January 17, 2013. Jane Mallett Theatre, Toronto.
The legendary cellist Pablo Casals chose to remember and share only his positive impressions of other people’s cello performances. Following his example, I can say my first impression of Kaori Yamagami’s solo cello recital last evening was her bravery. What an awesome risk it is to sit in front of an audience and abandon yourself to the magnificent beast that a cello is.
Koari Yamagami plunged into her solo recital last evening with Bach’s Suite No.1, in G for unaccompanied cello, BMV 1007. Her style seeks out the emotional highs and lows, the extreme registral shifts and her intonation is impressive, especially in the deep grindings. I also enjoyed the smooth, even flow of the Sarabande. Toiling through the Bach seemed to relax her, and right from the start of Hindemith’s Sonata for Solo Cello, Opus 25, No. 3 (1922), Ms. Yamagami let us know she was having fun.

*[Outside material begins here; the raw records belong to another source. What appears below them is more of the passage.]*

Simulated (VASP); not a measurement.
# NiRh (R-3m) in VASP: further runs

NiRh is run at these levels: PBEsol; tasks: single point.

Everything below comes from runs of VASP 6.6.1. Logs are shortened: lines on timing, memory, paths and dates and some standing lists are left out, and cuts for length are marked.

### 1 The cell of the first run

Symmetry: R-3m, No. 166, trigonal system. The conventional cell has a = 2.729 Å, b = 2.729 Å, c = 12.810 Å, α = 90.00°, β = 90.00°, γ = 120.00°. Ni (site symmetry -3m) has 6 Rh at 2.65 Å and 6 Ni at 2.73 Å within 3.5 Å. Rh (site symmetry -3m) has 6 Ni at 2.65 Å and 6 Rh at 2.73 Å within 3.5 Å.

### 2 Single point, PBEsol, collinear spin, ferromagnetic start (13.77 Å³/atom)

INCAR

The music is quirky: contrasting passages are symmetrically grouped in five short movements with a pair of fast movements surrounding the long slow one at the centre. Ms. Yamagami showed great flexibility, shifting her enjoyment from the soaring emotional flow of the opening passage to the sharp angles, strained double stops, curt meanderings, mutterings, and brief, abrasive excursions that follow. Her voicings, especially in the second movement, are human, alive, full of a goofy humour, and fun. In the third she expresses a mahogany melancholy, tender pathos with deft, deeply felt bowings. Ms. Yamagami takes the concluding movement at a gallop that blends the melodic, percussive, and comic elements of Hindemith’s shapely work. It is as if she takes on the ease of this work that was written mostly in a single day.
Her technique in Giovanni Sollima’s Alone (1999) was dazzling. The opening calls for her to play arco, often double and triple stopped, punctuated by delicate pizzicato plinkings embellished with glissando’s, and she made it look easy. The emotion ranges from mournful groanings to the locomotive gaiety of a hoedown, the pace from slow-mo drag to fiendishly fast. Solima, a Sicilian-born cellist who has collaborated with Patti Smith is a real find.
Ms.Yamagami’s performance of the Bach Suite (No. 5 in C Minor) benefitted from the energy she generated with Hindemith and Sollima, though it retained a sense of remoteness. However, the Reger and Cassado Suites that followed brought her back into the heart of things. The Reger Suite No.1, Op.131c (1915) owes a lot to both Bach and Brahms, and makes huge technical demands on the soloist. While she met these demands, Kaori’s rhythmic strength, her sense of dramatic voicing, and her humour were outstanding.
The Suite for Solo Cello (1926) by Gaspar Cassado, a man who’s inventive life would make a good movie, is an adventurous composition that pulses with bagpipe drones, and dances in flambouyant Habanera figures. The demands of this three movement Suite played to Ms. Yamagami’s strengths in colour, rhythm and drama, bringing to a successful end this varied and personalized program.